Which are the institutions of the EU? Name main competences of the European Commission, European Parliament and Council of Ministers. Name the 2 new offices-posts established by the Lisbon Treaty, which came into force on 1 December 2009.
Name some Human and social Rights (rights and freedoms) covered by the Treaties, and are related to the case.
Identify in this case the problem(s) and describe the defence of the worker`s rights.
What is the impact of fundamental rights of EU law on cases concerning third country nationals (lawfully residents in one of the Member States of EU).
Can you see any case of discrimination-unequal treatment in this case? If yes, then describe possible ways of defence.
In reference to the Conventions proposal, the European Union is founded on values of respect for human dignity, liberty democracy, equality, the rule of law and respect for human rights. These values are shared in common with respect to the member states. Furthermore these societies are defined by pluralism, tolerance, justice solidarity and non-discrimination.
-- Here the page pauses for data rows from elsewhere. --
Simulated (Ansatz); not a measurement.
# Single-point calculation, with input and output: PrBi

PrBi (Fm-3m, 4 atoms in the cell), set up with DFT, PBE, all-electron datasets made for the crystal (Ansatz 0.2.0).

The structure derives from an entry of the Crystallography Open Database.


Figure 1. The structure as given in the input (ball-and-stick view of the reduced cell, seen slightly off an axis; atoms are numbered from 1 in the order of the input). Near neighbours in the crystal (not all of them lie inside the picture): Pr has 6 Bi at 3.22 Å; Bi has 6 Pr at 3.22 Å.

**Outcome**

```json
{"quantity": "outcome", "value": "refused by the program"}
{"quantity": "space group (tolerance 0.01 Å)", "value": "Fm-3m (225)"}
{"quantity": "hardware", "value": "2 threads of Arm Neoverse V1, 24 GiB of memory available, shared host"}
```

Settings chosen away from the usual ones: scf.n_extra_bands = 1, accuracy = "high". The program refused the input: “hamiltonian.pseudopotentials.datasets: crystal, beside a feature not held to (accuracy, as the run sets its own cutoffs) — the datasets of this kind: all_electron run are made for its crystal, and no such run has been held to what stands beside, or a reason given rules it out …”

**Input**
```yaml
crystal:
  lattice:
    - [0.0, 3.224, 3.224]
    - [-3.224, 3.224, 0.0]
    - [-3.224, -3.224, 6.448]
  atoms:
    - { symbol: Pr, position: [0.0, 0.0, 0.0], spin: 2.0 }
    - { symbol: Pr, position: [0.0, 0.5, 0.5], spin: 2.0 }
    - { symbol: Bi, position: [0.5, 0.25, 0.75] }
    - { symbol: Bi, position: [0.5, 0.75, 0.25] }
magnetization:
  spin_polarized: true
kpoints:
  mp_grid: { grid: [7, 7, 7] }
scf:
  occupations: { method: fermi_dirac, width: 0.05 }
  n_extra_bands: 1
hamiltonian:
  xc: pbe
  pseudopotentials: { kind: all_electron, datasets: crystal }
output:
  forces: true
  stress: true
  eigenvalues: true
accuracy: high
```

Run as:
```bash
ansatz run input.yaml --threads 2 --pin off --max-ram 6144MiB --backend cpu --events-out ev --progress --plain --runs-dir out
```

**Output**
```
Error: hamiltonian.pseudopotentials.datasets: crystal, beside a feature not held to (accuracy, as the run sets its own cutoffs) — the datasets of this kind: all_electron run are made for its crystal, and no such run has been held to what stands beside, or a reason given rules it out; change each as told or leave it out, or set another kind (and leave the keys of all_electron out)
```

The moral foundations of the European Union are centred around the principle that freedom results directly from peace, unity and equality; and with this in mind, freedom of movement beyond borders dividing member states for workers, freedom of establishment, freedom to provide services, free movement of goods and freedom of capital movements. These founding principles of fundamental freedom ensure businessmen the freedom of decision making, workers the freedom to choose where they work, and consumers the freedom of choice between the widest variations of product. The freedom of competition allows for businessmen to offer their products/goods to a wider range or spectrum of consumer/customer. Workers can look for employment and/or change their place of employment according to their own needs or wishes throughout the European Union. And finally the consumer is provided with the ability to select the most affordable and best products from the wider range of goods available to them as a direct result of increased competition.
The institutional structure of the European union consists of five main institutions; the European Parliament, Council of Ministers, Commission, Court of Justice and Court of Auditors, and four other important bodies (European Economic and Social Committee, Committee of the Regions, European Central Bank and European Investment Bank).
As of recent, alongside the five main institutions (European Parliament, European Council, Council of Ministers, European Commission and Court of Justice) there are two secondary institutions (Court of Auditors and European Central Bank). So it can be said that there are seven bodies officially recognises as institutions.
The Commission is responsible for proposing policy and legislation. It is the guardian of all European Treaties and Laws and can initiate action against Member States which do not comply with EU rules.
The European parliament is the only directly elected EU body. It represents the people of the EU in contrast to the Council of Ministers, which represents the governments. The European parliament’s powers have steadily increased with each change of the EU treaties. Most new laws in member states now stem from the need to implement European legislation – and most of that is amended and adopted by the European Parliament.
The council of ministers is an institution that has the final vote on legislation proposed by the European Commission and approved by the European Parlaiment, in some cases the council, unlike the parliament, may initiate new laws.
The EU Treaties now cover the four internal market freedoms, namely free movement of goods, services, people and capital. It also bans all discrimination based on nationality, gender, race, ethnic origin, religion, disability, age or sexual orientation. It emphasizes the right of residence throughout the EU for all its citizens. And it allows them to vote and stand in local and European elections in every Member State. In addition, there is the Community Charter of Fundamental Social Rights of Workers.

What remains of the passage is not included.